Billions of dollars are at stake by investors betting on value stocks outperforming growth stocks and vice versa. Is one better than the other? Value investors cite the success of Warren Buffett and Benjamin Graham, which is hard to argue against. However, growth investing has also rewarded investors in companies like Google, Apple and Facebook. But, active investment managers pursuing both styles have not proven very successful at beating the overall market.
The idea of both growth and value are compelling. The difficulty becomes defining which companies belong in which bucket. High fundamental growth rates versus low valuation are the obvious company characteristics to sort out. But, what about companies that are somewhere in the middle? Another problem with defining style is that certain sectors will be over represented, reducing the benefits of diversification. For example, companies in the technology sector have historically had faster growth rates and represent a large part of the “growth stock universe”. Financial stocks tend to have lower valuations and represent a large part of the “value stock universe”. However, most investors probably don’t want to make a large sector bets which can lead to more performance volatility.

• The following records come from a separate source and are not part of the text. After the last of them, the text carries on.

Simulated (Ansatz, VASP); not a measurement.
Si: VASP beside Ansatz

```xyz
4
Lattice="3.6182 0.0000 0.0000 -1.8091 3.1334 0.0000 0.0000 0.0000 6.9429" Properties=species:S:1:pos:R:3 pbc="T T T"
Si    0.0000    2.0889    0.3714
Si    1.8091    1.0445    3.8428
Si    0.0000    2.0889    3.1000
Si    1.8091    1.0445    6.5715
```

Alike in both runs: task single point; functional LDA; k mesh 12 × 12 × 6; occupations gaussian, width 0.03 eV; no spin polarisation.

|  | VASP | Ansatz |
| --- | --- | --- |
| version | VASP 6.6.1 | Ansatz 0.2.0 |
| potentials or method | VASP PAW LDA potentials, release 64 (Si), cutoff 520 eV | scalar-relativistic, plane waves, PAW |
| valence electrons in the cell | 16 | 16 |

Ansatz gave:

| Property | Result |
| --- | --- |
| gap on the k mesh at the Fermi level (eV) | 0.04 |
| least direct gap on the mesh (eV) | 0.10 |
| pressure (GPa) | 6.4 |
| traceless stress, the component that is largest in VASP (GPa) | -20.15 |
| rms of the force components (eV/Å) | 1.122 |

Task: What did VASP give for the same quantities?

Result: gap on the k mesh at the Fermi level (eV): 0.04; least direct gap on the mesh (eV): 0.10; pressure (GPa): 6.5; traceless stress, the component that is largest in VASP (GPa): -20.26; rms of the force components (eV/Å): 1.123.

Over long time periods, style tends to average itself out, but with significant swings in performance along the way. For example, last year, per the highlighted figures below, value dramatically outperformed growth in both large and small cap.
However, over the last 5 and 10 years, the difference between the two is minimal. In the end, is an investor better off in one versus the other? We believe the answer is no and that long term investors should be focused on getting core equity exposure rather than focusing on style which goes in and out of favor. Core investing also avoids the performance swings that can cause investors to lose confidence and make changes at inopportune times.